Blessings Chidakwa-Herald Reporter
The emergency major clean-up programme, Operation Chenesa Harare, rolled out by the Government at the end of last week to clean out heaps of garbage in Harare and increase water supplies by a third, has been extended for a week in Harare and rolled out countrywide.
The operation was in response to the rising number of cholera cases, with Harare now the national epicentre, with trucks and earthmoving equipment moved into Harare to clear the huge heaps of uncollected garbage and emergency financing arranged to buy chemicals for the still inadequate water treatment plants in the city so there was at least the basic water supply needed for health.

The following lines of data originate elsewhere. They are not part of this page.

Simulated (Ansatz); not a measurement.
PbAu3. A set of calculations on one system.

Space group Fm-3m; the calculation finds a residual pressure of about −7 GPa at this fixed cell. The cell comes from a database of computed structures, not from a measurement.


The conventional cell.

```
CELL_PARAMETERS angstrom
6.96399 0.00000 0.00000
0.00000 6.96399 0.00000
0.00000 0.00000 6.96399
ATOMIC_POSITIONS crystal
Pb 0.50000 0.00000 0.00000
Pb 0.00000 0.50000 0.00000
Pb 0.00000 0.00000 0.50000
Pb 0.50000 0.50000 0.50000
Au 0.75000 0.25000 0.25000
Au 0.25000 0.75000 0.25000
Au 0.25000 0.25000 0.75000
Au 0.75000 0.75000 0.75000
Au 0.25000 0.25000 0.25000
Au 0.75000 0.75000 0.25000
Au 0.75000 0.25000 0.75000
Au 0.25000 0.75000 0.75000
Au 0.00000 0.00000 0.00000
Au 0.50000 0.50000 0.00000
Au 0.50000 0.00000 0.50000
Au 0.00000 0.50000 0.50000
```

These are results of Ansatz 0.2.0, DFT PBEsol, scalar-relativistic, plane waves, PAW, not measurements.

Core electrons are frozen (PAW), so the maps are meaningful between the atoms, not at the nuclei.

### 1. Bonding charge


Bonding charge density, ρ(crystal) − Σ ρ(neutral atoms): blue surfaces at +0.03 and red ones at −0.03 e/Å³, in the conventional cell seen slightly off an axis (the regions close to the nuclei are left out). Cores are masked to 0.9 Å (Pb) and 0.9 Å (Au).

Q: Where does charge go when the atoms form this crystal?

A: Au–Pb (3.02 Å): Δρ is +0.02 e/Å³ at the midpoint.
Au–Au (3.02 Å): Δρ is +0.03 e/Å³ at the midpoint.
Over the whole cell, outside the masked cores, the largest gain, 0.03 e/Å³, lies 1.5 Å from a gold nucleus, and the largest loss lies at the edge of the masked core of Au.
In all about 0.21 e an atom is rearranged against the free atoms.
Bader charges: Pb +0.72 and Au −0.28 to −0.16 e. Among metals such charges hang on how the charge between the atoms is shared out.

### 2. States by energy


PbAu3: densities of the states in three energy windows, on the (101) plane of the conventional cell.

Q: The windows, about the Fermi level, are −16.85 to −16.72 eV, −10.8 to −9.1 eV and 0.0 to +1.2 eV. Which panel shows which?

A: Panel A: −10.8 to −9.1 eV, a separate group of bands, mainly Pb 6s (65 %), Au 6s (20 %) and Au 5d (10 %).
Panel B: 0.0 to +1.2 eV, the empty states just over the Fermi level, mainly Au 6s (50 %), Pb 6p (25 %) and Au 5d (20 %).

But as the fleet moves around the city, a lot more garbage than originally expected has been found dumped on open spaces and roadsides, especially in southern Harare and most particularly in and around Mbare, so the operation has been extended for another week.
Incompetence of some local authorities, mostly urban ones in refuse collection has led to illegal dumpsites mushrooming exposing citizens to health hazards forcing the Government to chip in.
Department of Civil Protection chief director Mr Nathan Nkomo yesterday also said Operation Chenesa Harare is continuing smoothly and is in region 3 which covers the Harare southern suburbs being the largest region.
“We are prioritising region 1 and region 3, but for Mbare we had underestimated the volumes and we are extending the blitz by another one week to carry out the operation effectively. We will be having a meeting tomorrow (today) to chat about the way forward. So far so good, we are so happy, but we are trying our best given the constraint which has been on the ground,” he said.
While municipalities have the clear responsibility to clear garbage, and while they have the legal independence to do so, Mr Nkomo noted recently that central Government could move in during an emergency.
According to the Civil Protection Act it mandates the DCP to carry out such operations focusing on the environment, especially on section 2 of the environmental pollution and disruption of essential services.
Mr Nkomo said what has led to the Government to swiftly intervene is the cholera outbreak and after the exercise they will let councils carry over with their duties of refuse collection.
Local Government and Public Works Minister Winston Chitando said the Operation Chenesa Harare will be replicated countrywide.
“The programme which we now have to come up with in the short and medium term is to ensure that we do not go back.
“Work is still there, but the Government is determined to ensure that Chenesai Harare works, Chenesai every local authority works. We want all local authorities to have good order and for the residents to have good services,” he said.
A Mbare resident Mrs Precious Chibhero hailed the Government for the exercise although challenging councils to collect refuse regularly to avoid a similar situation.
“We were living between a rock and a hard surface due to dumpsites all over the place. To us flies, maggots and the stench was the norm. Being spared from contaminating cholera was only by the grace of God,” she said.
Another resident, Mr Tinarwo said their plea is for the local authority to send in its refuse trucks to collect waste at least once a week so as to avoid a repeat of the same disaster.
“It is a good move that the Government has chipped in, but the council should also take advantage of the blitz to beef up its trucks and start collecting refuse,” he said.
Mrs Annastancia Mlambo said they are grateful to the Government for the removal of dumps.
“Words are not enough to say thank you especially during the cholera crisis. We were fearing for our lives.”
Another resident Victoria Gwebi, however urged residents to play their part by also being responsible.
“At household level we can do waste separation, especially that which is degradable.
“We can just dig a small pit and avoid throwing it at the mushrooming dumpsites,” she said.